It’s known as “The Land of Fire” – but one organization that fights for freedom of the press has dubbed it the “The Land of Repression.”
Either way, it’s a country you’ll be hearing plenty about in the next few weeks.
On June 12, the inaugural European Games will be launched – in Azerbaijan.
The former Soviet republic is hosting the new, Olympics-style event, featuring 50 nations contesting 30 sports over two weeks.
All the major European countries will be there, if not all the leading athletes. Some sports will use the European Games to help decide who goes to next year’s Olympics; others are treating this as a junior tryout.
For Azerbaijan, however, hosting the Games is critically important in a broader plan to reinvent the country on the global stage.
Its leaders want to use sport to change the way you see it. To make that happen, President Ilham Aliyev reportedly has spent about $10 billion of the oil-rich state’s money on this event alone.
Next will come a Formula One race, hosted – like the European Games – in the Azeri capital Baku in 2016. Following that will be the 2017 Islamic Solidarity Games.
Elevating Azerbaijan through sport even extends to sponsoring the shirts of Spanish football team Atletico Madrid, which are emblazoned with that “Land of Fire” slogan.
Aliyev is at the heart of this movement. Prior to becoming president in 2003, he led the country’s national Olympic committee – a position he still holds.
“You could say that he comes from sport, he understands sport, he gets sport,” says Simon Clegg, former leader of the British Olympic Association, now the chief operating officer of the European Games.
“He realizes how sport can be used to deliver political objectives, whatever those political objectives are.”
Comparisons have been drawn with the likes of Russia and Qatar, whose leaders also sought to reposition themselves through sport.
President Vladimir Putin oversaw vast expenditure on Sochi’s Winter Olympics last year, while Qatar won the right to stage the 2022 FIFA World Cup – which follows Russia in 2018 – not to mention the 2019 athletics world championships and other, similar events.
Both Russia and Qatar face – and largely dismiss – allegations of human rights abuses and corruption in relation to major sporting events.
Human rights campaigners say Azerbaijan, in attempting to emulate them, is no different. Just days from the start of Baku 2015, they say the freedom of Azeri citizens is now more restricted than ever.
“The past year, I would argue, has been the worst on record for human rights in Azerbaijan since the breakup of the Soviet Union,” says Rachel Denber, deputy director of Human Rights Watch.

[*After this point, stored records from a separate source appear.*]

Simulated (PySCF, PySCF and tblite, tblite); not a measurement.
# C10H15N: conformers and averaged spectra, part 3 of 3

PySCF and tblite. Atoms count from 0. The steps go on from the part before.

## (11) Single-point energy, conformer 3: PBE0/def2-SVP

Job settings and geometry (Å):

“I don’t think it’s fair to expect countries to have perfect transitions overnight, or maybe even in 24 years (since Soviet disintegration in the region, in 1991). But I do think it’s fair to expect them to not regress significantly.”
Denber accuses Azeri authorities of imprisoning dozens of political, youth, and human rights activists on spurious grounds, as the country clamps down on freedom of expression.
Journalist Mehman Huseynov says he was one of those targeted.
Huseynov told CNN he was arrested after helping to found a pro-democracy campaign during the 2012 Eurovision Song Contest, also hosted by Azerbaijan.
“I allegedly beat four or five police officers,” said Huseynov, arguing the charge was laughable.
“These policemen are an elite unit. It took them one and a half months to bring up that charge. They were waiting for the end of Eurovision to start the revenge campaign.”
Huseynov says he has been barred from leaving Baku, let alone Azerbaijan, for most of the past four years. He believes his phone is tapped.
“We are living in something like an ‘empty society.’ Everybody is frightened. Independent journalists are intimidated,” he told CNN.
“International events are not helpful for us.”
Azad Rahimov is Azerbaijan’s minister of youth and sports. He is a crucial figure in the organization of the European Games, and the man tasked with building the nation’s profile through similar events.
Speaking to CNN, Rahimov directly addressed human rights concerns in his country for the first time.
“We have no journalists sitting in prison,” says Rahimov.
“We have our open, opposition press. We have a lot of different newspapers and magazine opposition, we have open internet. How do we have so many newspapers, if they are all in prison?
“I, personally, really don’t understand the link between human rights and the European Games. I don’t understand that. Because it’s a totally different issue.”
Rahimov prefers to see the European Games through the lens of positive change being brought to Azerbaijan. As an example, he points to dozens of Olympic sports complexes that have been built there in the past 15 years.
“As a government, we pay big, big attention to sports construction involving young people,” he says. “We want to see our future generation healthy, and sport is the best opportunity and possibility to get that.”
‘We are treated very well’
Azeri athletes happily supported this vision when CNN visited some of Baku’s fast-improving facilities.
“Thanks to God, I have everything. Our government gave us everything we need,” says wrestler Rovshan Bayramov.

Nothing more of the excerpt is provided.